Monday, 12 January 2015 13:00

The Canary Islands Tree That Makes Rain

The Canary pine (pinus canariensis) is a miracle tree. Its needles make rain from the clouds  and protect the tree from intense forest fires.

When the Trade Winds blow clouds and mist through the Gran Canaria pine forests the mist condenses on the long, droopy needles and falls as rain. This allows the pine forests to grow in areas with little rainfall, provided that they are high enough to get covered in cloud during the winter. The same long needles protect the trees from fires by burning fast before the heat damages the growing buds. 

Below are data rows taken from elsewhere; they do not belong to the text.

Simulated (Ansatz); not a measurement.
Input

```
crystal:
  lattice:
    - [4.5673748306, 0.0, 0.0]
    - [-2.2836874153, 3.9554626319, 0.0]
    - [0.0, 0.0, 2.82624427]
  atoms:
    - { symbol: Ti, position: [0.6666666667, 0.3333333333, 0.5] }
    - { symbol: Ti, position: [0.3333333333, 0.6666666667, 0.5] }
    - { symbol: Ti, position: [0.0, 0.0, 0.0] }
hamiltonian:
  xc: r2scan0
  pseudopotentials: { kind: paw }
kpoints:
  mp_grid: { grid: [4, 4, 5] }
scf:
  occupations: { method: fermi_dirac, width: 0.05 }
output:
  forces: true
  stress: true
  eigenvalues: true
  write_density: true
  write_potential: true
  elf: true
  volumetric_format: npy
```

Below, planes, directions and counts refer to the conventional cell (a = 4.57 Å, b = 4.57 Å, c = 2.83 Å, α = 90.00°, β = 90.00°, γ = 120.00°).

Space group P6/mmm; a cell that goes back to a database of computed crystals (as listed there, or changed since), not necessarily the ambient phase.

Canary pine grows all over the mountains of Cumbres of Gran Canaria, as well as on Tenerife, La Palma and El Hierro. It can reach 45 metres with a trunk at least 1.5 metres in diameter. The island's pine forests are home to a number of endangered animals and plants, including the Blue Chaffinch.

Gran Canaria's forests are recovering after centuries of over-exploitation and most of the forest you see was planted after the 1960s: Big old pine trees are rare as most were cut down for timber and charcoal.

Canary pine trees have lots of other uses: The seeds are edible, and a needle tea treats colds, coughs and bronchitis. Canary pine oil from the needles makes a powerful rub for arthritis and rheumatism, as well as being antiseptic. Canary pine wood is excellent for making furniture, but is no longer harvested. 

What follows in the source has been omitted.